This month's contributor for "How Sound Affects" is Panama Jackson. He is a co-founder and currently the Senior Editor of VSB (Very Smart Brothas). He graduated with a degree in Economics from Morehouse College and a Master's in Public Policy from the University of Maryland-College Park. He has written for The Washington Post, Ebony.com, The Root, Huffington Post, Allhip-hop.com, as well as other outlets. From 2012-2013, Panama was a host on TheBlaqout Show, an internet radio show broadcast via www.blis.fm and has been a special guest on several radio shows, both terrestrial and internet. He has been a featured panelist and guest speaker at various universities including: Princeton University, Howard University, Florida A&M University and Delaware State University.
Panama also promotes events and parties in the Washington, DC, area, to include a monthly VSB curated, 90s themed party called Reminisce. In 2011, Panama was a special guest on "The Ed Gordon Show" on BET and has helped create and moderate various panel discussions through and arrangement with the Washington Post regarding African-Americans in mass media, relationships and politics.

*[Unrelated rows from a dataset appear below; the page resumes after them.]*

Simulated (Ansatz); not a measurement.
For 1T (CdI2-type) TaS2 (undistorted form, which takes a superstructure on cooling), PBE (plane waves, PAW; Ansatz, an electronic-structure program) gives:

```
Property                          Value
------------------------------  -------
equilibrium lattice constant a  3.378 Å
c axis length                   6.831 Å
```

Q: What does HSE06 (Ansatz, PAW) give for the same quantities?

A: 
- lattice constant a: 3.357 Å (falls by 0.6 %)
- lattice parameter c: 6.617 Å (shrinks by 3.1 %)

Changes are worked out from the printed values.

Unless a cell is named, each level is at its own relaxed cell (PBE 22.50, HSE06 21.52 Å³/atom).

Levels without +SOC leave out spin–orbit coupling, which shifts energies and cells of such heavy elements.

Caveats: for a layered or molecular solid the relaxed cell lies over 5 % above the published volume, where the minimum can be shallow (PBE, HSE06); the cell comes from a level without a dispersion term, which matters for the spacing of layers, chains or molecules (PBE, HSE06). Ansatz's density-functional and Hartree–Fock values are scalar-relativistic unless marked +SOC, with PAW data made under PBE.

Like most kids who fell in love with hip-hop but grew up overseas (military), I learned about hip-hop through a very tried and true method: I stole my older sister’s tapes. I’d sneak in, dub them, then put them back and have all of the newest hotness from across the Atlantic at my disposal. I didn’t know who the artists were, but I had my fix. My older sister used to date or was friends with some guy who went back to the States frequently and would come back with what might be the world’s first mixtapes. He was from the South so a lot of those tapes featured artists from Houston, Louisiana, and a lot of West Coast emcees. Once those ran out, I remember meeting this guy in my middle school who always had new hip-hop so we became fast friends as well. Point is, I always had a supplier of music even if I had no idea who I was listening to; I just knew that I liked it.
Sure I knew, or had at least heard about NWA, but I didn’t really know their songs that well or even know if I’d heard them. It didn’t even matter. One of those tapes had a bunch of songs from what I’d later find out was Dr. Dre’s The Chronic album after I bought it in the store and was like, hey, I’ve heard this before as I rapped along the words on the bus to some field trip. That had the unintentional side effect of making people feel like I was rain man for hearing a song once and knowing all of the words. Little did they know that I had those songs well in advance.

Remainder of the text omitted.